FEM-Design has for many years been known for its great concrete design, but the last two versions came with even more features and improved automatic design algorithms. Get going with the new powerful features and save both time and materials!
Documentation – Step-by-step report with all formulas and checks, including Eurocode references
A big goal for the FEM-Design development is to have transparent and clear presentations of all design checks carried out in the software. From two years ago, you can obtain step-by-step reports for all checks implemented in the software, regardless of situation, material or other. Yes, even for shells! The presentation shows all relevant formulas with Eurocode references. This will not only make it much easier to understand and manually check the design but also be a great addition to the documentation for the project.
Tip: Select the “Utilization” result and choose the magnifying glass. Right-click on an object to see all checks carried out for the specific result.
Bar design – Powerful auto design and easy manual input of reinforcement
Did you know that it is now possible to set symmetry conditions for the automatic bar design? You can also idealize the loading situation by ignoring torsion forces in bars for the design. This means that you can perform design of individual members in the global model in more cases which saves both time and energy.
If you wish to check an existing bar, you can easily add the reinforcement by using the parametric reinforcement layout feature and make manual adjustments to your specific situation. In the manual design window, you can also view the interaction volume for My, Mz and N!
Tip: Go to the display settings and show the applied reinforcement. Now you can view the reinforcement in the 3D view to get a better understanding of the layout.
Shell design – Improved auto design algorithm, crack width calculation and non-linear material
FEM-Design 21 comes with an improved algorithm for automatic shell design. This algorithm will generate a layout with about 10-20% less reinforcement than previous versions. This new algorithm is a great starting point for the reinforcement layout and will save you time and materials in your design.

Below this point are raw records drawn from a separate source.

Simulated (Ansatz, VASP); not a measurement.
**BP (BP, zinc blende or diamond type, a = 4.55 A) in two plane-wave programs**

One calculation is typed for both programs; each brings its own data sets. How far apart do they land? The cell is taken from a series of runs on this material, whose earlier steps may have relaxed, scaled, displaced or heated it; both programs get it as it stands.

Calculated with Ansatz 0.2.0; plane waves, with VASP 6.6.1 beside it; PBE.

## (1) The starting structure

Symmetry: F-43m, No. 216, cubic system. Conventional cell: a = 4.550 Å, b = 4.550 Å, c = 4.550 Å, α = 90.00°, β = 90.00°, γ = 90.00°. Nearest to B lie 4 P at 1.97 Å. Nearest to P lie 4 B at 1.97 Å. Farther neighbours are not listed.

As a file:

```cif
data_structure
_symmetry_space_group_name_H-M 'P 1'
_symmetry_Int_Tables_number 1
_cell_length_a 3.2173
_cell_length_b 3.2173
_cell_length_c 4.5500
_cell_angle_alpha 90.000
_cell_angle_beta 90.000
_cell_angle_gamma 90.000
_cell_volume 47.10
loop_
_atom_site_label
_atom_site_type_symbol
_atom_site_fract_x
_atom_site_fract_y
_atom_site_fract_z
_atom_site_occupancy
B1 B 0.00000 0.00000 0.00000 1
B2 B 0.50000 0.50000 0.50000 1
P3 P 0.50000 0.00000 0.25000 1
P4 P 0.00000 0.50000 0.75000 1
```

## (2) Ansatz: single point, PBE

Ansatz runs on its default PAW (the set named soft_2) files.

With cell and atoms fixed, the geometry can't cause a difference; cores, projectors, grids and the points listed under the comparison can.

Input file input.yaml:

Visualize the cracks calculated according to Eurocode in the 3D view and design the reinforcement with regard to the crack width. Take your analysis to the next level and perform a non-linear analysis considering the decline in stiffness caused by the cracking. This non-linear calculation will typically result in a more beneficial load distribution with reduced reinforcement since areas with high concentrated loads will crack and be unloaded.
Tip: You can select to automatically design the shells with a fixed diameter or spacing. Here you can also select which algorithm to use (the new algorithm is called “Minimal area of rectangles”).
Punching and shear – Design your shell shear and punching reinforcement
Punching design is available for both columns and wall ends in FEM-Design. You can define the area manually or let the software detect possible punching regions automatically. Run the check only with longitudinal bars or add extra punching reinforcement in the area.
In FEM-Design 22, it will also be possible to design and add shear reinforcement in different areas. Using the built-in feature, you can add shear reinforcement to your plate or wall to obtain extra shear capacity besides the capacity obtained from the longitudinal bars.
Tip: Did you know you can change the automatically generated punching area? This can be used in cases where you have a top plate or a column capital. Use the “Modify region” tool or another CAD-tool to change the region.
Concealed bar – Design part of your shell as a bar!
With the feature called Concealed bar, you can design part of the shell as a bar. The software will integrate the forces over an area to obtain the corresponding forces in a line in the shell. This line is then designed as a bar object with stirrups and longitudinal bars at the top and bottom. This is a great tool for designing concrete areas above openings or edge beams in plates.
Tip: Did you know that concealed bars can have any direction? You can just as easily use it to design part of a wall as a column!
Great peak smoothing settings
Peak smoothing is a must when dealing with concrete design based on forces from a finite element analysis. This is because of possible singularities in the analysis result but also comes from the common practice of distributing the forces with regard to cracking, support width or similar. FEM-Design has some great features for peak smoothing where you can automatically generate the areas or manually define them. The area is mesh-independent which helps to keep a structured mesh even though many peak smoothing regions are used. You can select which internal forces you want to apply peak smoothing to and the method of how to distribute the mean value. Either a constant value over the area or distribution as a parable.
Tip: It is often a good idea to apply peak smoothing for the moment internal force but not on the shear force. Since the shear force is the derivative of the moment, the maximum moment (where you usually want to apply peak smoothing) coincides with the position where the shear force changes sign. Taking an average value over an area with two different signs in the shear force often results in a cancelling-out effect.
Fire design – Advanced fire design for shells and bars
The fire design in FEM-Design Concrete 3D is based on a finite element analysis of the heat flux in the section. This means that all kinds of sections can be designed for fire. Because of this, it is also possible to reduce the material properties of every individual reinforcement bar taking into consideration the actual temperature in that position. It is also possible to design plates and walls for fire in FEM-Design 22.
Tip: The available design methods for the fire design are the zone method and 500° isotherm. The zone method divides the section into different zones, and each zone has reduced material properties concerning the temperature in that position. The 500° isotherm reduces the section and ignores concrete where the temperature exceeds 500°C.
Did we mention that all this, and more, is included in one module – the FEM-Design Concrete 3D module?